The CEO of Willowbrook, David Copperfield, heard about the investment opportunity and is confused about the outcome. From his initial conversations with the Soft Drinks Division’s manager, it sounded like a good investment.
Copperfield is also reconsidering its investment in cider-based drinks – in the three previous years, Cider has shown a net loss. When Copperfield launched the Cider product line four years ago, he gave the division manager until this year to come ‘out of the red’. 80% of the Cider division’s direct fixed costs could be avoided by discontinuing the product line. At this point, Willowbrook has not identified an alternate use for the Cider production space, and all three divisions are currently running at 80% of practical capacity.
a. Multilevel income statement, showing the three divisional incomes and the corporate net income (for Willowbrook overall).
b. Calculate the ROI, residual income, and EVA for the new investment considered by the Soft Drinks Division.
c. Provide a differential analysis of lifetime costs of the Soft Drinks Division’s investment.
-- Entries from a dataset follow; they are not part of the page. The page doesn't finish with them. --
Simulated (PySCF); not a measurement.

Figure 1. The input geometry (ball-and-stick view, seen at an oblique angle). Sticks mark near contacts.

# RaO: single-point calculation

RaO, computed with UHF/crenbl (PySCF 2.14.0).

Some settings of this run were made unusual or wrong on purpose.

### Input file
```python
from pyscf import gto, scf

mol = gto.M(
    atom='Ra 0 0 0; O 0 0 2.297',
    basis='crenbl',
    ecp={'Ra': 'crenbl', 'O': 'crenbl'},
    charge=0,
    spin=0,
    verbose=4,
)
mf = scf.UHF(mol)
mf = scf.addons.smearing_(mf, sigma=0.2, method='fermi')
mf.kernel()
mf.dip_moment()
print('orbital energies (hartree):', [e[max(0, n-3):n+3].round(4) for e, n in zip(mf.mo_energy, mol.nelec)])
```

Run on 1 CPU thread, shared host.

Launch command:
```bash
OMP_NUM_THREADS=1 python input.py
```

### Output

d. Did the Soft Drinks division manager make the ‘right’ decision (i.e., was it in Willowbrook’s overall best interest for the Soft Drinks division to reject the investment)? Explain your answer.
e. Recreate the multilevel income statement from requirement (a) showing the overall effect on net income if Willowbrook were to discontinue the Cider product line. Provide a recommendation on whether to discontinue the Cider product line.
f. Provide a recommendation on a different way to allocate corporate overhead.